An interval-analysis based music similarity engine

Find the project on Github

Current Version: 0.3.3

Github

About CRIM Intervals

Based on Python and Pandas, and music21 (https://web.mit.edu/music21/), CRIM Intervals is a pattern finding engine for musical scores, with an emphasis on the kinds of melodic and harmonic patterns found in Renaissance polyphony. It has been developed as a primary data analysis tool for Citations: The Renaissance Imitation Mass (http://crimproject.org and https://sites.google.com/haverford.edu/crim-project/home), but can be applied and adapted to a wide range of styles.

Results are reported in Pandas dataframes (and thus exportable in a variey of standard formats for further analysis), and also via several visualizations methods.

Some methods in CRIM Intervals also work with CRIM Project data created by human observers.

Getting Started with CRIM Intervals

CRIM intervals is now available in a series of interactive Jupyter notebooks easily launched via Binder at https://github.com/RichardFreedman/CRIM_Public_Notebooks. These can in turn be downloaded and adapted for your own use.

What can CRIM Intervals do?

As explained in the ReadMe section of our public Jupyter notebook (https://github.com/RichardFreedman/CRIM_Public_Notebooks), CRIM Intervals performs a variety of tasks.

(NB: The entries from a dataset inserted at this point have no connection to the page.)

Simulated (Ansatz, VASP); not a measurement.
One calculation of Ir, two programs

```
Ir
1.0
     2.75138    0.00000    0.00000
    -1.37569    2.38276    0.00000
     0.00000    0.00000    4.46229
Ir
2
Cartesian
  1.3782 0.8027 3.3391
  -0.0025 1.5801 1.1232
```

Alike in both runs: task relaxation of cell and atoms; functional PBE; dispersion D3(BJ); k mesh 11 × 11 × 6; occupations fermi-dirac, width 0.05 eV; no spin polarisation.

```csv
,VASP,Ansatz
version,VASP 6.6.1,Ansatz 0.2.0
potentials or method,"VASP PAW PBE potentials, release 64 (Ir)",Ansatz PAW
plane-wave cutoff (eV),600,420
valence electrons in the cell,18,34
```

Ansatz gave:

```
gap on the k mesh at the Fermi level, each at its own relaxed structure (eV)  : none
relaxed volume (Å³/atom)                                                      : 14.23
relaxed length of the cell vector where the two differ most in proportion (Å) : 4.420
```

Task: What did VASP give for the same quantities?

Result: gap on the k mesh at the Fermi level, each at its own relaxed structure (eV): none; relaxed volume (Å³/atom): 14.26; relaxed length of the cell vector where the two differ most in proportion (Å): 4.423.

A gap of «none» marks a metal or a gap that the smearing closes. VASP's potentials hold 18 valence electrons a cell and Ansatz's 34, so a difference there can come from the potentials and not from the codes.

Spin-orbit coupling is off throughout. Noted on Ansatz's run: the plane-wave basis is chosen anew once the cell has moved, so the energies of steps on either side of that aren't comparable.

The individual tools (called methods in Python and Pandas) can be adjusted in various ways, such as diatonic vs chromatic, compound vs simple intervals, real vs constant durations, as well as pattern length, similarity.
Read the documentation with this command print(model.YourMethod.__doc__), where you will replace 'YourMethod' with the name of the individual method, for example print(model.melodic.__doc__).

Notes, Durations, Rests, Patterns (Melodic, Harmonic, Modular)

CRIM Intervals as various methods, notably:

notes, which finds all the notes and rests in a score, with a tabular score-like representation of the pitches, pitch classes, and durations (expressed in music21 "offsets", in which each quarter note corresponds to the value of 1.0). It can also derminte the location of any note as a measure+beat reference with detailIndex
melodic, which finds melodic intervals in any voice part, with various options for diatonic, chromatic and zero-based distances. Intervals can be compound (distinguishing between tenths and thirds, for instance), or simple, and can include quality (distinguishing major and minor thirds, for instance), or not.
harmonic, which finds harmonic intervals between every combination of two voices in a piece, with various options for diatonic and chromatic. These intervals can also be directed (as when a tenor voice sounds above the altus), or not.
ngrams, which finds nGrams of any length in each voice part. nGrams are frequently used in linguistic analysis (https://en.wikipedia.org/wiki/N-gram), and can help us find repeating patterns within and among works.

Other Features

Finds notes and patterns according to actual or incremental durations. The default method follows the actual durations (so that melodic tones and ngrams are simply strings of events representing each new tone in a given voice), but we can also select a sample by fixed incremental durations, for instance by every half-note.
Finds contrapuntal modules of any length. Modular analysis represents in numerical values a combination of the vertical intervals made between any two voices with the melodic intervals heard in the motion of the lower voice. A module of 7_Held 6_-2, 8 for instance, represents vertical intervals of 7, 6, 8 between two voices and in the lower voice a tied note followed by a descending second. Together these five events represent a typical cadence formula. Repeating modules are a key part of Renaissance contraputnal style.

Complete documentation of these capacities is available via doc.strings via this command print(model.YourMethod.__doc__), where you will replace 'YourMethod' with the name of the individual method, for example print(model.melodic.__doc__).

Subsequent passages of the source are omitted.